Have you used it yourself?

For testing of course – on Linux.

Powershell runs on Windows, Linux and MacOS. Powershell comes by default I think on Windows 10 and 11. It may have slight differences in abilities from the Linux/Mac version, but (I think) this usually relates to access to the hardware, which should be irrelevant for this use. It would be handy if someone out there (@twMat ?) gave the script a test run on Windows.

I’ll give it a try within a day or two. I didn’t previously because by the time you kindly posted it I had already backed-up almost everything manually. But I realize now that I probably didn’t communicate that though! Thank you @Mark_S

And, of course, a huge thank you to @simon ! Speed seems to be as normal now! Regarding:

installing a robots.txt file to instruct web-crawlers not to relentlessly follow every filter and sort link in the “Explore” page.
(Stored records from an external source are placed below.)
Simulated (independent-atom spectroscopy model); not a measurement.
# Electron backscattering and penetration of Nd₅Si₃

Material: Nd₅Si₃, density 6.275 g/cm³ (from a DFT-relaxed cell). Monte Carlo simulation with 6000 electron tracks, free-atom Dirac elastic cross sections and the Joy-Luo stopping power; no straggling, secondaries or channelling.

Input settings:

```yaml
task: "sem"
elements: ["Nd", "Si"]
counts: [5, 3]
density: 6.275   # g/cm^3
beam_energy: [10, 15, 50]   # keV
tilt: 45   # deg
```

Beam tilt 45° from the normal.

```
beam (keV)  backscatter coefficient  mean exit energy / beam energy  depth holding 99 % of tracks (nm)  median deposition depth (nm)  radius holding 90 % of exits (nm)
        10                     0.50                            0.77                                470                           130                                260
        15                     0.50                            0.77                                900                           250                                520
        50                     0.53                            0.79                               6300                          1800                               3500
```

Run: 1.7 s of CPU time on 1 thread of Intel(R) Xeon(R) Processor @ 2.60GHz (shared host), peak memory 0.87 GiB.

…it’s a bit strange though that the problems arose suddenly, not gradually, so if web-crawlers were always “following every filter…” then why would it change all of a sudden…? Or maybe they themselves, or how they do their thing, changed ~2 weeks ago? Or maybe there was a sudden influx of users? Or an abrupt change in how users use the system?

I’m working with this backup script, and it keeps stalling. My feeling is that the site problem isn’t over yet.

I have gotten the powershell script to work on my old Win 7 machine. I forgot that Powershell actually works better under Linux than Windows. There’s a couple of extra steps people will need to know about.

I’m adding code to retry download attempts.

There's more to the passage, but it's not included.